The 2019 Global Education Monitoring Report launched on Sunday in Marrakech, Morocco, recommends that, among others, migrant and refugee children need to be included in the national education system.
The report was launched ahead of the Economic Commission for Africa’s (ECA) Conference of African Ministers of Finance, Planning and Economic Development.
According to Audrey Azoulay, the Director-General of UNESCO, currently, laws and policies are failing migrant and refugee children by negating their rights and ignoring their needs.
In her foreword, Azoulay noted that ignoring the education of migrants squanders a great deal of human potential.
"Sometimes simple paperwork, lack of data or bureaucratic and uncoordinated systems mean many people fall through administrative cracks. Yet investing in the education of the highly talented and driven migrants and refugees can boost development and economic growth not only in host countries but also countries of origin,” Azoulay noted.
"Provision of education in itself is not sufficient. The school environment needs to adapt to and support the specific needs of those on the move. Placing immigrants and refugees in the same schools with host populations is an important starting point to building social cohesion. However, the way and the language in which lessons are taught, as well as discrimination, can drive them away.”
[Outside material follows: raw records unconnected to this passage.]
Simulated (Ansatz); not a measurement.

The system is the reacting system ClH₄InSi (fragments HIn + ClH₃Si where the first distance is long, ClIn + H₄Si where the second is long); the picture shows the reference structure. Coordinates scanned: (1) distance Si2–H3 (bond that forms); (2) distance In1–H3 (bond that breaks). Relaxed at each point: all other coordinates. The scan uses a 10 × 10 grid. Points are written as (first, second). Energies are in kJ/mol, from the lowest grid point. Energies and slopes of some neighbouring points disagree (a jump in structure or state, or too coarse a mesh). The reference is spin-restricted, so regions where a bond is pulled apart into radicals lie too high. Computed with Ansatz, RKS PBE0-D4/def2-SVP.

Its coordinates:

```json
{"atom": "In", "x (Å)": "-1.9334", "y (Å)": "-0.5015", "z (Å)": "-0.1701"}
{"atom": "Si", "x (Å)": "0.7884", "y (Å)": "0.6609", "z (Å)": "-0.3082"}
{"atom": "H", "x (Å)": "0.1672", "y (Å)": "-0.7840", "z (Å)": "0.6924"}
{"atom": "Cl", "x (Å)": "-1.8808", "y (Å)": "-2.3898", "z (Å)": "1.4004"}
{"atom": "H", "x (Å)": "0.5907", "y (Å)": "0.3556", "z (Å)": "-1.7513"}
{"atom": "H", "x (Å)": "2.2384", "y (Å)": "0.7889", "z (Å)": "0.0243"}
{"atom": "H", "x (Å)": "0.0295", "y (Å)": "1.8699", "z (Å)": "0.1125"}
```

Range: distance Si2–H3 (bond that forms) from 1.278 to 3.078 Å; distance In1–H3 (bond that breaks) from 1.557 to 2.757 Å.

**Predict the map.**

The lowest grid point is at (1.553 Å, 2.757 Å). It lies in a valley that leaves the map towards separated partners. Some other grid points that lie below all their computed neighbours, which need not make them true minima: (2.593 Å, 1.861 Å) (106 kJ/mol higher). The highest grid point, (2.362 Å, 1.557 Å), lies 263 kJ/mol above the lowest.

The report points to Rwanda as one of those countries doing its best for refugee children, despite challenges.
Rwanda – with an affected population of 170,000 people, mostly from Burundi and the DR Congo – pledged in 2016 to include 18,000 refugee children in primary schools and 35,000 adolescents in secondary schools, eliminating the need for parallel camp-based provision.
Between 2016 and 2017, the refugee enrolment rate increased from 54% to 80% in primary and from 34% to 73% in secondary schools. Rwanda joined the comprehensive refugee response framework (CRRF) in February 2018.
The CRRF is a UNHCR tool – in line with a vision for a fairer and more sustainable response to refugee crises – to ensure, among others, that countries that host refugees are better supported, refugees are included in communities, and all refugee children go to school.
The CRRF specifies key elements for a comprehensive response to any large movement of refugees. These include rapid and well-supported reception and admissions.
After the report’s launch, Manos Antoninis, Director of the Global Education Monitoring Report, team, told The New Times that countries have a lot to learn from Rwanda.
"Rwanda benefitted from the CRRF to assign resources to support Burundi refugees in preparatory classes and then swiftly transition them to mainstream classes,” Antoninis said.
"And this is a very good practice that shows a spirit of shared responsibility and solidarity for refugee children and their education.”
Sarah Anyang Agbor, Commissioner for Human Resources, Science and Technology at the African Union Commission, said the report is of particular importance to the AU.
The AU theme this year is "Year of Refugees, Returnees and Internally Displaced Persons in Africa: Towards Durable Solutions to Forced Displacement.”
It is estimated that a total of 68.5 million persons are displaced, across the world. This is by far the highest ever recorded figure since the Second World War. Globally, the number of displaced populations increased in 2017 by 2.9 million.
Some 85 per cent of the refugees are hosted by developing countries "putting significant strain and pressure on the resources of countries and local communities.”
In February 2015, African ministers of education met in Kigali – during a meeting led by the AU Commission and UNESCO – to agree on a common position and identify priority areas for the development of education on the continent.
Agbor said the African education strategy is "for the first time in alignment with global goals.”